Edward Robinson, came into manhood at the beginning of the most inventive and important century of the world's history. In 1828, the English Parliament offered a prize for the best model steam engine to run on rails from Manchester to Liverpool. Several men in different parts of the world were experimenting with steam power, but the prize was awarded to George and Robert Stevenson of England, for their prize steam engine the "Rocket." A charter was granted and this engine made its initial run from Manchester to Liverpool in 15 Sep 1830, the same year as the organization of the Church of Jesus Christ of Latter Day Saints. This date marked the beginning of great things. A new Era of science and religion.
Edward Robinson had the distinction of being the first conductor, or guard, on this train. The English nobleman for whom Edward acted as footman owned a big block of stock in this new enterprise and he gave Edward this position because of the deep trust he had in him.
Edward used to like to tell of that first run and how they sprinkled sand on the rails to keep the cars from slipping when they got going so fast as 26 miles per hour. In the American Fork Cemetery on Edward Robinson's tombstone is carved a picture of the engine "The Rocket", under which is engraved "Edward Robinson, First railroad conductor on the World."
With a good salary and a thrifty wife, Edward and his little family were very happy, welcoming each child as it came into their lives to bless their home and name, but the grim reaper came and robbed them of two of the children Mary and Martha.
In 1840, the same year that Mormonism was first preached in England, Little William, who was one year old, became seriously ill, and Mary, a very religious woman with a great interest in this new religion, sent for the Mormon Missionaries. Brigham Young was then in Manchester and came to their home, anointed and laid his hands upon the sick child's head, and promised the parents that he should be made well and live to a ripe old age. William has been a living testimony of this healing, and always spoke of it with appreciative reverence. Soon after this, Edward also joined the church and he often let the missionaries ride free on the cars. He would say, "Sit still and say nothing." More than once he took them to his tailor and ordered a suit of clothes for them.

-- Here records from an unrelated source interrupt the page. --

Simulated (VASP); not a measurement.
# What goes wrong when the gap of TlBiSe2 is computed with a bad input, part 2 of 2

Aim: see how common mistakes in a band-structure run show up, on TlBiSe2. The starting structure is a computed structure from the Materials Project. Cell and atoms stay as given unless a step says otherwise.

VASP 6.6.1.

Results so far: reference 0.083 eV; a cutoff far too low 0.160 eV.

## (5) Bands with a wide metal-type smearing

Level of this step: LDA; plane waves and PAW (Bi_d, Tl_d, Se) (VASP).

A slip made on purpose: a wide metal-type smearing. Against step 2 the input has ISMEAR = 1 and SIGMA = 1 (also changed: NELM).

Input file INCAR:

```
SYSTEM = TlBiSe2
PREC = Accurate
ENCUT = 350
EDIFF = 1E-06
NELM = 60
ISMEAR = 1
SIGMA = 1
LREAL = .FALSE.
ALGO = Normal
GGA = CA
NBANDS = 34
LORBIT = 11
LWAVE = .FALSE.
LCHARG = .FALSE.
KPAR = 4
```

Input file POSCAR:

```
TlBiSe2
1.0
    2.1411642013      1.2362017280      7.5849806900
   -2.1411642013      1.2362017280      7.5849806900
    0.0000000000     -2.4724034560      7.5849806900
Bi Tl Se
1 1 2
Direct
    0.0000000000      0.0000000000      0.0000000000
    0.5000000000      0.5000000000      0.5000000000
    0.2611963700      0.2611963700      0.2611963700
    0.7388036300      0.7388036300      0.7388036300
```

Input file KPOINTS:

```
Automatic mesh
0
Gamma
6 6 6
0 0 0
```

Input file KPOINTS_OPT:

It took a year or so for Mary Smith to persuade her husband to quit his fine position and leave their native land to join the Mormon Saints, who were then in Illinois, but the prayers of this little woman prevailed and in 1842, Edward and Mary with six children, left their native land for America. Upon leaving, the railroad company presented Edward with a silver watch in which was engraved, "To Edward Robinson in token of regard from the Directors of the Manchester-Liverpool Railroad, 1842." This watch is now in the keeping of the Daughters of the Pioneers of American Fork.
They crossed the ocean in an old sailing vessel, the "Henry" in October 1842. It took nine weeks to cross the water. They were delayed by storms and Mary and two of the children lay at death's door during most of the voyage.
They were indeed happy to set foot on ground, but as soon as they landed, they changed ships for the steam-propelled flat river boat which sailed up the enchanting Mississippi for Nauvoo. The Saints had built this beautiful city in Illinois on the banks of the Mississippi on swamp lands, thought worthless by others. Edward, believing this to be their permanent home, took their savings and immediately built them a lovely, little red brick two-story home. This was the happiest year of their lives. They were living and learning the gospel of Jesus Christ as taught by the Prophet Joseph Smith and others.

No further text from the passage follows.